It seems that Coinbase is in the spotlight these days following the recent numbers that popped up. Check out the latest reports about this below.

Coinbase sees huge info requests from official entities

Coinbase, a cryptocurrency exchange based in the US, has reported a significant increase in the number of customer information requests received from government and law enforcement agencies over the past three years.

According to Coinbase’s latest transparency report, the exchange received a total of 13,079 requests from October 1st, 2022 to September 30th, 2023, which is a 6% increase from the previous year.

This number also represents a significant increase of 209% in comparison to the 4,227 requests made between July 1st, 2020 and December 31st, 2020. Interestingly, 57% of the requests came from outside the United States, with 19 countries such as Armenia, Cameroon, Costa Rica, Colombia, Moldova, Côte d’Ivoire, New Caledonia, Pakistan, and Sri Lanka making their requests for the first time.

“The ~57% of requests from outside of the United States was a ~6% increase over our previous report.

~73% of law enforcement requests were from the US, Germany, U.K. and Spain.”

The US remains the highest source of law enforcement and agency requests though with 5,686, followed by Germany with 1,908.

“United States: Remained the top country with the highest number of requests in both 2022 and 2023, with a slight increase in 2023.”

The number of requests from authorities in Australia, Portugal, and France has significantly increased, with growth rates of over 262%, 211%, and 52%, respectively.

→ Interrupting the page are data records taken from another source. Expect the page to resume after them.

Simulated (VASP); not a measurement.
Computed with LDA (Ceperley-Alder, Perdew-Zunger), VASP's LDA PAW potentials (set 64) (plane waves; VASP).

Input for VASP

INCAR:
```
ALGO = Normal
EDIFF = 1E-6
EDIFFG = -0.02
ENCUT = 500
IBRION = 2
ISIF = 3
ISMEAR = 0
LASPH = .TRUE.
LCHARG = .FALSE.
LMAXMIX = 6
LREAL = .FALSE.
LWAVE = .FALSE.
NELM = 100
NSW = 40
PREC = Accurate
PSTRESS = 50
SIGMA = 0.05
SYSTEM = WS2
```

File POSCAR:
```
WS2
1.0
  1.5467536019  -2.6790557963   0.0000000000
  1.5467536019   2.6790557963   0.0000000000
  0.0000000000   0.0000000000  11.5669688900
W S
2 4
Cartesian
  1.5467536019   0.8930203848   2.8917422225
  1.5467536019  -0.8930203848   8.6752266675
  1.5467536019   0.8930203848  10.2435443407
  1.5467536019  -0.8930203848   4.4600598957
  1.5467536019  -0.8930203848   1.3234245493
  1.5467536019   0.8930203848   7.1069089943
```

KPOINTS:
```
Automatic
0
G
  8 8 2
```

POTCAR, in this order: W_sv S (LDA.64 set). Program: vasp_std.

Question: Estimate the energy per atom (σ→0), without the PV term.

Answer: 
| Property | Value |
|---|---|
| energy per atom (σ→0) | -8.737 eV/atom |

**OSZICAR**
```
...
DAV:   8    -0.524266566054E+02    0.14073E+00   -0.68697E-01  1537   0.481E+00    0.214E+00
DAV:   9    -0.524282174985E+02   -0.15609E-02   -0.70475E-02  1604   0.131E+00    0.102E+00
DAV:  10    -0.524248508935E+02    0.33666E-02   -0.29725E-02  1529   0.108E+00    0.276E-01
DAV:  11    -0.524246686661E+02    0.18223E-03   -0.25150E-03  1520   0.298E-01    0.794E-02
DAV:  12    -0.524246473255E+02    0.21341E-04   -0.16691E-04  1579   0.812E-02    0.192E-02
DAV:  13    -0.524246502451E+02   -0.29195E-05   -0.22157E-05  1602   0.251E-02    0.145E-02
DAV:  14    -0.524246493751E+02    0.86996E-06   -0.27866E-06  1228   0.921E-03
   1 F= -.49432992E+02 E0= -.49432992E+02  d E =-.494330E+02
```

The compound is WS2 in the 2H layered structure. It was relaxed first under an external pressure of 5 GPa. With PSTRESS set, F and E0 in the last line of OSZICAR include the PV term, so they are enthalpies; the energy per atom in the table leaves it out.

Coinbase asserts its commitment to balancing the privacy of its customers with its legal obligations.

“Each request we receive is carefully reviewed by a team of trained experts using established procedures to determine its legal sufficiency. Where necessary, we will seek to narrow requests that are overly broad or vague in order to provide a more appropriately tailored response, and in some cases we object to producing any information at all (such as if the request is legally insufficient).”